Aussie broadcasters introduce oral history methods
By Santi W.E. Soekanto
JAKARTA (JP): From a tape-recorder placed on a table in the center of a small auditorium at the Australian embassy came the voices of several women, breathless and full of reminiscence.
"It's getting dark and every 10 minutes there was a sound of a siren....the radio gave warnings.
"Suddenly there was a gust of wind...and the sky turned red, and we heard cracking sounds."
The women kept on talking amid the sound of sirens and cracking noises which vividly gave the impression of a natural disaster occurring during the time the conversation took place.
The sirens and cracking noises were simulated. The women, however, were the real survivors of Cyclone Tracy which devastated the Australian city of Darwin on Dec. 25, 1974, killing 50 people and destroying more than 12,000 homes. Around 30,000 people had to be evacuated by airlift after the disaster.
The women were respondents of two experienced Australian broadcasters, Tim and Ros Bowden, who were giving a practical seminar on the use of oral history techniques for radio documentaries here last Thursday.
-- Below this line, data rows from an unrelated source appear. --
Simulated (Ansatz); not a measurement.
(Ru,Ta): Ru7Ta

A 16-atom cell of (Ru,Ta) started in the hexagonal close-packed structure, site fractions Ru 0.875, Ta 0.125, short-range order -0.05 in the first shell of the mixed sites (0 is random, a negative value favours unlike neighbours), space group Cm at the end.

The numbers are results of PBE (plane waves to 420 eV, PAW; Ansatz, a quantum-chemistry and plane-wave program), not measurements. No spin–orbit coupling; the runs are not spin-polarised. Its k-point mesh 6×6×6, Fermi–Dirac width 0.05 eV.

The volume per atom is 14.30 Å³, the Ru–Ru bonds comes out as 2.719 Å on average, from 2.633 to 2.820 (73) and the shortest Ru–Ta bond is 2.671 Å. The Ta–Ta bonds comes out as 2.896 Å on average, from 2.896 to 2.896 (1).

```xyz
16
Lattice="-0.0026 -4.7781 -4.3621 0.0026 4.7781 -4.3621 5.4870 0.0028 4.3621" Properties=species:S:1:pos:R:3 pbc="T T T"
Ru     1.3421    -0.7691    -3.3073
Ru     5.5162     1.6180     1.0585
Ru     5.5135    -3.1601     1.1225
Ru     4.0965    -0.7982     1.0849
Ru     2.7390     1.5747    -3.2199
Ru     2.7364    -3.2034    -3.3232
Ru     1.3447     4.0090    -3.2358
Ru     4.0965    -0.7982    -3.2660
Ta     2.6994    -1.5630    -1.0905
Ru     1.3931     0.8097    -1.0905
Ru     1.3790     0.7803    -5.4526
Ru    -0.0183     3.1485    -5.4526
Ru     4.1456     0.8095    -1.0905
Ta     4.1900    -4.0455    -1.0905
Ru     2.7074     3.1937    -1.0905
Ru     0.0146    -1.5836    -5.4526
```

The Bowdens, both from the Australian Broadcasting Corporation in Sydney, demonstrated how the techniques of interviewing people involved in certain historical events can lend drama to the reporting.
Both believed that the use of the techniques in broadcasting would provide a more human view of history, which is more interesting than a mere recounting of historical facts.
"What we are doing here is essentially telling the stories of ordinary people, their views of certain events involving them," Tim said.
Ros, for instance, played a recording of her interview with a woman about her struggle in nursing the wounded during World War II.
"It was so cold...the eggs were frozen, and we needed to peel them first before boiling them," was how the respondent described her experience, giving a vivid picture of the biting wintertime and the horror of war.
Tim played a part of his oral-history-based series of documentaries on the life of people in Papua New Guinea, which he called the colony of Australia.
From Tim's recording came a young woman's voice haltingly recounting her feelings and experiences as a person of mixed- blood, Australian and Papuan.
"I like to think of myself as a Papuan...but mostly I feel like I'm an in between....in between feels so like....in between." the girl said, her voice a mixture of sadness and acceptance.
Flavor
The Bowdens gave several practical suggestions for broadcasters wishing to use the techniques, including the need to cross-check for accuracy, seek for background information as well as ways to "catch the flavor" of history being retold.
"When you interview people involved in certain historical events, ask them the same question: Why did you survive?" Tim suggested. "And they will tell you human stories."
For some of only the handful who attended the seminar, the tapes had indeed given them a more vivid and interesting description of the history being told.
"If broadcasters at the state-owned Radio Republik Indonesia station used the techniques, their news reporting would be more interesting," said a young man. "Right now, news reports from RRI are so dull."
For others in the audience, who happened to be employees at the Indonesia's National Archive Center, the seminar gave "nothing new".
"We are also trained to interview people involved in historical events or historians," said Aat, a woman employee at the Center.
The seminar was part of the Australia Today Indonesia '94, the biggest trade and cultural promotion program to date. An officer at the Cultural Department of the embassy, however, expressed regrets that, despite its usefulness, the event was attended by only a small number of people.
Tim Bowden, a Sydney-based journalist and author, has recently completed an oral-history-based series of programs called Crossing the Barriers. The series deal with experiences of Asian students who came to Australia from the 1950s and 1960s under the Colombo Plan.
Tim joined the ABC in 1963 in Tasmania and was posted in Singapore as a foreign correspondent in 1965, with assignments in Indonesia, Malaysia, Thailand and the Philippines as well as the Vietnam war. In 1974 he joined the ABC's Radio Drama and Features Department and began making radio documentaries.
Among his published books are One Crowded Hour-Neil Davis, Combat Cameraman, The Way My Father Tells It-The Story of An Australian Life and Antarctica and Back in Sixty Days.
Tim's wife, Ros, also worked as a producer for a public radio station and has taught radio documentary techniques to Aboriginal students in the Northern Territory.
She has produced a number of oral-history-based documentaries for the ABC beginning with a four-part series on women, Work of Equal Value, a program on The Australian Women's Land Army and on Early Women Aviators.
Ros won the Human Rights Award for a Radio Documentary in 1987 with Being Aboriginal in which Aboriginal Australians describe their feelings about their own history.